HNA-backed HK Airlines launches all business class flights to London
The launch of Hong Kong Airlines Ltd.'s all business class long-haul flights to London reflects an unconventional and risky attempt by the startup carrier: it is attempting to break the dominance of Cathay Pacific Airways Ltd. and other international airlines in the city's highly competitive aviation marketplace.
The foray by the fledgling carrier, backed by Chinese aviation and leisure conglomerate HNA Group Co., is part of a major expansion drive that involves ramping up its fleet and destination count. The goal is to get investors on board ahead of an initial public offering, expected later this year that will raise up to US$300 million.
Mr. Yang also said the airline is considering launching similar premium services to Paris later this year.
Operating more than 20 Boeing and Airbus jets, Hong Kong Airlines last week began flights to Taipei—one of the world's most profitable commercial air routes—and unveiled plans to hire hundreds of flight attendants to boost its cabin service staff by nearly 60% by the end of this year to meet the needs of an expanding fleet.

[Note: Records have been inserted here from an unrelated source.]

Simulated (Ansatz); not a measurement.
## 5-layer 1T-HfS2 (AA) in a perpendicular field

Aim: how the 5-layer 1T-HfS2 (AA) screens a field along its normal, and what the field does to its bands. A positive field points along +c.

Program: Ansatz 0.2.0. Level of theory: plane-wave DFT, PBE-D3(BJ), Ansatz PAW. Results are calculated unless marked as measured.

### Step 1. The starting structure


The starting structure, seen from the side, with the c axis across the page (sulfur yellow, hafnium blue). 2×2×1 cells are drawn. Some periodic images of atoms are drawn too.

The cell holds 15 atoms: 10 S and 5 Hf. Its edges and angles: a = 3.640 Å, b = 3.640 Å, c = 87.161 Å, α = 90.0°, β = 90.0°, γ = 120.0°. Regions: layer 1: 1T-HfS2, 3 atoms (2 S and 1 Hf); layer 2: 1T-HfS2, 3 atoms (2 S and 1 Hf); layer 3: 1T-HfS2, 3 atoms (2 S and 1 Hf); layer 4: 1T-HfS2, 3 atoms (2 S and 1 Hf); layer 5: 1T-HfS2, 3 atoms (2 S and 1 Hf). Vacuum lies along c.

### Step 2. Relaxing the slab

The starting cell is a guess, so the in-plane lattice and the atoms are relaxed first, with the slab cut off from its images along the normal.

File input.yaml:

On Wednesday, the airline inaugurated a daily service from Hong Kong to London's Gatwick airport using Airbus A330 planes configured with two types of business class seating, aiming to capture business and premium leisure traffic between the two international financial hubs by charging lower prices. Since its launch in 2006, Hong Kong Airlines has struggled to compete effectively in its home turf against the much bigger and financially sound Cathay Pacific. The smaller airline resorted to flying to short-haul regional routes between Hong Kong and leisure destinations in Asia.
Meanwhile, the city's high cost base—including high wages and airport fees—prevented the carrier from pursuing a low-cost business model, which has been hugely successful in other parts of the region with brands like Malaysia's AirAsia. The move to start all-business class flights underscores the pressing need to carve out a niche for itself.
Dozens of companies have in past decades tried and mostly failed to sustain profitable all-premium flights, as they grappled with heavy capital obligations from surging costs as well as inconsistent demand. Short-lived European and U.S. luxury carriers such as Silverjet, Maxjet Airways Inc. and Eos Airlines Inc. all went bust around the 2008 financial crisis.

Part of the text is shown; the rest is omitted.